OCTA seeks input on Coastal Rail Resiliency Study, plan to protect rail line due 2025

OCTA seeks input on Coastal Rail Resiliency Study, plan to protect rail line due 2025 Image credit: Orange County Transportation Authority

The Orange County Transportation Authority (OCTA) is gathering feedback on the Coastal Rail Resiliency Study, which includes an initial assessment identifying the most vulnerable areas along 7 miles of coastal rail between San Clemente and Dana Point.

The Coastal Rail Resiliency Study aims to protect a critical link in Southern California’s rail infrastructure. Concepts continue to evolve, including incorporating sand nourishment into the reinforcement of the rail line with riprap and revetment. The OCTA team continues to explore the permitting process, logistics and cost of delivering large amounts of sand in a timely manner.

The goal is to ensure that rail traffic can continue moving without additional interruptions along this vital rail connection that links San Diego County passenger and freight traffic to Orange County and areas farther north. The priority is to address the areas identified in need of reinforcement before the next storm season arrives. 

OCTA will continue to work with local, state and federal partners and explore all funding options. Rough estimates on the potential solutions range from approximately $210 million to $340 million depending on multiple factors such as the permitting process, availability of materials, and securing specialized equipment.

Beyond the initial assessment, additional concepts, developed with community input, are scheduled to be presented later this year, then refined, before a draft plan to address protecting the rail line in place for the next 10 to 30 years goes to the OCTA Board in 2025.

Because California continues to grapple with the increasing prevalence of storm-related damage to its transportation infrastructure, OCTA recognizes the importance of adaptive strategies to maintain safe, reliable and efficient rail service.

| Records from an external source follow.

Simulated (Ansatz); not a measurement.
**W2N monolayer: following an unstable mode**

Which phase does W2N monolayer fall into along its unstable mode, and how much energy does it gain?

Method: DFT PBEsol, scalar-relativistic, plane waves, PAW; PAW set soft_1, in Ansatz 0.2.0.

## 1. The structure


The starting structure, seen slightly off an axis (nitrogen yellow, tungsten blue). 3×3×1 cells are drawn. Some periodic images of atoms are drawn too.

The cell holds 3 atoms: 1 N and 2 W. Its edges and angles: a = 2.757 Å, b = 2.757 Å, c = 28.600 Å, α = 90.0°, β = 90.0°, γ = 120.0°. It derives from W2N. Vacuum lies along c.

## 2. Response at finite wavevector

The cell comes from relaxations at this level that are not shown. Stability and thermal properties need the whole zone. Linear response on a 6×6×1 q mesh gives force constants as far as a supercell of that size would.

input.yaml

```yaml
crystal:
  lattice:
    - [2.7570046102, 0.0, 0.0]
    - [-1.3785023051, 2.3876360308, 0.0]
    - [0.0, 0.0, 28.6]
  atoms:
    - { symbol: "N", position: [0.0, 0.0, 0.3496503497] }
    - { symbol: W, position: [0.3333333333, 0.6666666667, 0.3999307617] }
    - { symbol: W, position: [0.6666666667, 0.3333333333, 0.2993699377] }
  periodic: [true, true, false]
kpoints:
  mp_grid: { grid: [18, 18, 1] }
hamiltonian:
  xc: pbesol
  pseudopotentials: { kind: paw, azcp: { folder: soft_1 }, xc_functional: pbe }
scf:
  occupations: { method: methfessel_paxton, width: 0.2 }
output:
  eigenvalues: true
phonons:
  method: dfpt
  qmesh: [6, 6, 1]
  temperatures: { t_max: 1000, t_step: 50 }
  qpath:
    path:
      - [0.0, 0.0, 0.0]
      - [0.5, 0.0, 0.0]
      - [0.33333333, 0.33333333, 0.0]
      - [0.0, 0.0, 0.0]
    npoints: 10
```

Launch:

OCTA will work with all partners and stakeholders to explore long-term solutions for protecting rail movement for generations to come – solutions that could eventually include moving the rail line inland. As part of those long-term efforts, OCTA is advocating for a state-led capital project effort to address concerns along the 351-mile LOSSAN corridor to safeguard the future of rail transportation stretching from San Diego to San Luis Obispo.